I work on making multiprocessors easier to program by leveraging changes in both computer architectures and parallel programming models.
I'll be teaching CIS 501: Computer Architecture in Fall 2015.
We present Consequence, a deterministic multi-threading library. Consequence achieves deterministic execution via store buffering and strict ordering of synchronization operations. To ensure high performance under a wide variety of conditions, the ordering of synch operations is based on a deterministic clock, and store buffering is implemented using version-controlled memory.
Recent work on deterministic concurrency has proposed relaxing the consistency model beyond total store order (TSO). Through novel optimizations, Consequence achieves the same or better performance on the Phoenix, PARSEC and SPLASH-2 benchmark suites, while retaining TSO memory consistency. Across 19 benchmark programs, Consequence incurs a worst-case slowdown of 3.9× vs. pthreads, with 14 out of 19 programs at or below 2.5×. We believe this performance improvement takes parallel programming one step closer to "determinism by default".

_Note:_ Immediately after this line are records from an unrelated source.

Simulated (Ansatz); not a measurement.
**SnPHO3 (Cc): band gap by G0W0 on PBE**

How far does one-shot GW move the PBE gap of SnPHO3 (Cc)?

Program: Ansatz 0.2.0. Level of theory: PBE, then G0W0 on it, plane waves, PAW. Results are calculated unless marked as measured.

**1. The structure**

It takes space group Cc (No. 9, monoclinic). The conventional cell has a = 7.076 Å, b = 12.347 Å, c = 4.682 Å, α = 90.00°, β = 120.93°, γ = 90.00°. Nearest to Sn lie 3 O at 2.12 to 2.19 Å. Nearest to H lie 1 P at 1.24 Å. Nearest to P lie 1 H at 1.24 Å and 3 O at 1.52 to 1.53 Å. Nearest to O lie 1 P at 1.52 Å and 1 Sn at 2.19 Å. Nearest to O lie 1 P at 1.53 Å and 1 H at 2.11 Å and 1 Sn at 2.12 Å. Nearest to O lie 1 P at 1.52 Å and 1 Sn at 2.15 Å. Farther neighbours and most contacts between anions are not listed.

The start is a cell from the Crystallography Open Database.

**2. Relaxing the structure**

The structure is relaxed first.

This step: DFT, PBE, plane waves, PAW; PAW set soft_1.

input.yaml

Nondeterminism is a key challenge in developing multithreaded applications. Even with the same input, each execution of a multithreaded program may produce a different output. This behavior complicates debugging and limits one's ability to test for correctness. This non-reproducibility situation is aggravated on massively parallel architectures like graphics processing units (GPUs) with thousands of concurrent threads. We believe providing a deterministic environment to ease debugging and testing of GPU applications is essential to enable a broader class of software to use GPUs.
Many hardware and software techniques have been proposed for providing determinism on general-purpose multi-core processors. However, these techniques are designed for small numbers of threads. Scaling them to thousands of threads on a GPU is a major challenge. This paper proposes a scalable hardware mechanism, GPUDet, to provide determinism in GPU architectures. In this paper we characterize the existing deterministic and nondeterministic aspects of current GPU execution models, and we use these observations to inform GPUDet's design. For example, GPUDet leverages the inherent determinism of the SIMD hardware in GPUs to provide determinism within a wavefront at no cost. GPUDet also exploits the Z-Buffer Unit, an existing GPU hardware unit for graphics rendering, to allow parallel out-of-order memory writes to produce a deterministic output. Other optimizations in GPUDet include deterministic parallel execution of atomic operations and a workgroup-aware algorithm that eliminates unnecessary global synchronizations.
Our simulation results indicate that GPUDet incurs only 2× slowdown on average over a baseline nondeterministic architecture, with runtime overheads as low as 4% for compute-bound applications, despite running GPU kernels with thousands of threads. We also characterize the sources of overhead for deterministic execution on GPUs to provide insights for further optimizations.
Data-race freedom is a valuable safety property for multithreaded programs that helps with catching bugs, simplifying memory consistency model semantics, and verifying and enforcing both atomicity and determinism. Unfortunately, existing software-only race detectors are precise but slow; proposals with hardware support offer higher performance but are imprecise. Both precision and performance are necessary to achieve the many advantages always-on race detection could provide.
To resolve this trade-off, we propose RADISH, a hybrid hardware-software race detector that is always-on and fully precise. In RADISH, hardware caches a principled subset of the metadata necessary for race detection; this subset allows the vast majority of race checks to occur completely in hardware. A flexible software layer handles persistence of race detection metadata on cache evictions and occasional queries to this expanded set of metadata. We show that RADISH is correct by proving equivalence to a conventional happens-before race detector.
Our design has modest hardware complexity: caches are completely unmodified and we piggy-back on existing coherence messages but do not otherwise modify the protocol. RADISH can furthermore leverage type-safe languages to reduce overheads substantially. Our evaluation of a simulated 8-core RADISH processor using PARSEC benchmarks shows runtime overheads from negligible to 2x. Furthermore, RADISH outperforms the leading software-only race detector by 2x-37x.